A police report said the broadcaster was driving along Aria Street when shot by two male suspects on board a motorcycle without plate number, “causing his instantaneous death.”

It was also reported that the suspects pumped at least five bullets of a caliber pistol that has not been identified until now at the victim’s car.

Lapid was a known critic of former President Rodrigo Duterte and President Ferdinand Marcos Jr.

In a statement signed by COPC president Frank Mendez, journalists in Cagayan de Oro City strongly condemned the killing.

“The Cagayan de Oro Press Club expects the criminals to be caught soon and immediately brought to justice to answer the brutal killing of Percival Mabasa,” the COPC statement reads in part.

The Press Club also called for President Ferdinand R. Marcos, Jr. to act on the requested Executive Order of the COPC to continue the formation of the Presidential Task Force on Media Security so as not to defame the media representatives who kill just like the easy killing of Percival Mabasa.

The COPC statement also added that the Presidential Task Force on Media Security was only established during the previous administration.

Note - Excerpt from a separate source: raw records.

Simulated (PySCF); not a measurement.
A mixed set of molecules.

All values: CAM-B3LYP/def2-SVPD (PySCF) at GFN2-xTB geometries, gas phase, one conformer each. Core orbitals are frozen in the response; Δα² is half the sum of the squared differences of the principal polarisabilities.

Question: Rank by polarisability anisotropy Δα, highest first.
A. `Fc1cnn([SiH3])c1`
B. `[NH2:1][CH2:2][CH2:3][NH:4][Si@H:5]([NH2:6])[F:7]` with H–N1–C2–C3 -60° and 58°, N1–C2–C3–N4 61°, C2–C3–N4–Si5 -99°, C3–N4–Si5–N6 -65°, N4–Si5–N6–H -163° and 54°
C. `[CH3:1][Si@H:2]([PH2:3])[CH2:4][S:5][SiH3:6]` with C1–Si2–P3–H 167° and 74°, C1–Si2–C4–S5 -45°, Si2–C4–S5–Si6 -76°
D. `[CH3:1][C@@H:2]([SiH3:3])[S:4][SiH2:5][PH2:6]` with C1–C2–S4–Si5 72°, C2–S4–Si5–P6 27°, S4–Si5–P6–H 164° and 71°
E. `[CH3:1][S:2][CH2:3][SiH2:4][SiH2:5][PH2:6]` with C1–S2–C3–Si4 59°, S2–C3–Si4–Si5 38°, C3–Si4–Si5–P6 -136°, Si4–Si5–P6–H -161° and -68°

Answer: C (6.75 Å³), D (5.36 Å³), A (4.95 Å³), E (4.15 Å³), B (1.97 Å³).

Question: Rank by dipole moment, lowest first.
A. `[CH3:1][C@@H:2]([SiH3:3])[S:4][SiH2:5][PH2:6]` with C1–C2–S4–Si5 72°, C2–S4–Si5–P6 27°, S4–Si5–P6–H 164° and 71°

Meanwhile, the National Press Club of the Philippines also condemned the incident, saying that press freedom is enshrined in the country’s Constitution and “nobody should be deprived of life” for expressing what they believed in.

The National Union of Journalists of the Philippines said the killing “shows that journalism remains a dangerous profession in the country.”

“That the incident took place in Metro Manila indicates how brazen the perpetrators were, and how authorities have failed to protect journalists as well as ordinary citizens from harm,” the NUJP statement reads in part.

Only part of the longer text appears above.